Is a 15-year Mortgage Right for You?

Filed under: Market Comentary

mortgage 15When buying a home, some buyers have the ability and option to select a 15 year term rather than 30.  The same can be true for refinancing.  There are definitely benefits to a 15-year loan, including a lower interest rate, a shorter life on your loan, and spending less on interest payments. In addition, you are more likely to enter retirement debt-free.

But is a 15-year mortgage a good or bad idea?
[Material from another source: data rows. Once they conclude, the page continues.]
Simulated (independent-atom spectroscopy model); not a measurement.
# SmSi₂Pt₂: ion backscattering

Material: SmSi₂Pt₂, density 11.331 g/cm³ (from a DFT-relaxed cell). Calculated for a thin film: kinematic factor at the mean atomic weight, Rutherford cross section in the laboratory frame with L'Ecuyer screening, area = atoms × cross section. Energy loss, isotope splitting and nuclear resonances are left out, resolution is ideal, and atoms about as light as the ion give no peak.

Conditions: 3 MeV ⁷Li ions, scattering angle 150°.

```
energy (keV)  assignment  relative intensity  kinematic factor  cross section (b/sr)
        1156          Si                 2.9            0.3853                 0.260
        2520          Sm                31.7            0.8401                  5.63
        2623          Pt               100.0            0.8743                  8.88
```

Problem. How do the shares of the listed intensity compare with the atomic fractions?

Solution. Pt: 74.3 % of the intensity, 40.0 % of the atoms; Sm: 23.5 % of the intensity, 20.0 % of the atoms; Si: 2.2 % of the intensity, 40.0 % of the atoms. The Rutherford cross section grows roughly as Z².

Here are a few aspects to consider.

Is your income reliable?

If you work on commission or own a business, you will most likely see your share of ups and downs. If your income isn’t steady or predictable, a 15-year mortgage might present future financial issues due to the higher monthly payment you will have.  You may make enough money now, but can the same be said 8 or 10 or 12 years down the road?

Not having that steady income where for one or two months you don’t “bring in” what you normally do, you might encounter trouble covering your other expenses, which may cause a financial problem.

Is your “emergency fund” lacking?

A rule of thumb is that you should have enough emergency savings to cover three to six months of living expenses. If you have a 15-year loan and you unfortunately lose your job or experience some financial emergency, you might find yourself in serious financial difficulty.  If you don’t have these reserves, you might be better off with a more affordable 30-year loan where you will have lower monthly payments.

Do you have enough “flexibility” in your budget?

A good guideline is that your housing costs should never surpass 30% of your “take-home pay.” If your 15-year mortgage exceeds this, you may want to reconsider the 15-year option. By keeping your housing expenses below the 30% rule will allow you more wiggle room in your budget. And by doing so, you will be less likely to face any financial obstacles if you encounter some type of sudden expense you were not planning. In addition, having a lower payment will give you more flexibility to enjoy your hard-earned money.

Can you afford to impede other financial goals?

It is true that a 15-year mortgage will allow you to pay off your home faster, but it might hurt your financial goals. According to a MacArthur Foundation report, between 2011 and 2014, 52% of Americans had to make at least one major sacrifice to covering their housing payments. This could be cutting back on health care, adding to your credit card debt, or even postponing retirement savings.

So, if you are paying for college or attempting to build your retirement “nest egg,” you may want to reconsider a 15-year mortgage.

A 15-year mortgage is still a great way to get debt-free faster!

Despite the potential pitfalls, if you financial situation puts you in a position where a 15-year mortgage makes sense, then it’s a great way to reach “debt free status” faster.  Depending on your age and your future plans, it could also save you a lot of money.